Thatched roofs are beautiful in the eyes of many, and are an aesthetically pleasing option for game lodges and other buildings looking to cultivate a rural or ‘countryside’ look and feel, but they require significant maintenance, including protective measures against the possibility of a fire outbreak. At the same time, because they are so potentially flammable compared to other types of roof, the insurance requirements on buildings with thatched roofs can be onerous.
According to numerous insurance companies, a thatched roof is regarded as a non-standard construction by insurers – in contrast to roofs made of tile, slate, concrete, asbestos, metal or zinc, which are deemed to be standard - and this will be taken into account when determining your home insurance cover and premium.Your insurer will expect you to have your thatched roof professionally installed, to maintain it regularly, as well as take steps to reduce fire risk.
These steps include the following:
- Have your thatched roof installed and maintained by professionals.
Protect it against fire, using fire-retardant materials, which can help to delay the spread of a fire over and entire thatched roof, and also make sure that any chimneys are protected. Have fire extinguishers strategically available, and service them annually.
Protect against lightning: The direct lightning flash density is high in large areas of South Africa, and direct lightning strikes can cause fires; alternatively, lightning can cause a power surge, damaging electrical equipment and appliances in the same way as a power surge from an electrical utility source.
Hano Oelofse, managing director at lightning and surge protection company DEHN Africa, says, “DEHN Africa has been involved in a number of installations on lightning protection systems for thatched roofs, and we are excited to launch a new and exciting initiative, which combines our expertise in lightning protection with a holistic insurance offering. We believe this is a first in South Africa, where vast areas of our country are prone to the high possibility of a lightning strike at different times of the year.”
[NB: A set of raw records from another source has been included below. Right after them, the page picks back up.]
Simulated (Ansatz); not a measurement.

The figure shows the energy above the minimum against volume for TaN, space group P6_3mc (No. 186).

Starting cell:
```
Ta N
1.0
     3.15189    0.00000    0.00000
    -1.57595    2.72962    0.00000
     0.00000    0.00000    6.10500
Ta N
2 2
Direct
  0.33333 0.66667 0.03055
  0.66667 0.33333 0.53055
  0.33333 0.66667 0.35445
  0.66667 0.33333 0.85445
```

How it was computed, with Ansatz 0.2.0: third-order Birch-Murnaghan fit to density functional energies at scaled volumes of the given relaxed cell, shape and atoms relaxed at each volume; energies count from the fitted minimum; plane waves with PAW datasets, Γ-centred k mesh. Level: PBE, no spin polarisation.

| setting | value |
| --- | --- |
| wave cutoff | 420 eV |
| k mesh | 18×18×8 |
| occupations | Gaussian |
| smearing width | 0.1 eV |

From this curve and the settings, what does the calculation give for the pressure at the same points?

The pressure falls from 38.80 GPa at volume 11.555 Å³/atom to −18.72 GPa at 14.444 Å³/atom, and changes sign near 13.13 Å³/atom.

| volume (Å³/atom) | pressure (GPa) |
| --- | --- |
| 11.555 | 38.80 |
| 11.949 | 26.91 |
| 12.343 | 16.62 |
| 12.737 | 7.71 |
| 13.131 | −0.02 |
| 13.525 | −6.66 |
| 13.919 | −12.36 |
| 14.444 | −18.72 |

Oelofse notes that traditionally, external lightning protective equipment for thatched roofs has involved the use of a free-standing lightning mast, which must be higher than the thatched roof. “The idea is that the lightning flash will ‘seek’ a pathway to the ground and thereby discharge itself through the lightning mast; preventing your flammable roof from being struck by the lightning instead. However, the masts are very visible, which from an environmental perspective somewhat defeats the objective of having the thatched roof blend into the environment. The mast has to be installed at a height derived from the lightning risk assessment whereby the correct angle of protection is given according to each lightning protection level. The lightning mast must be high enough to cover the enire building.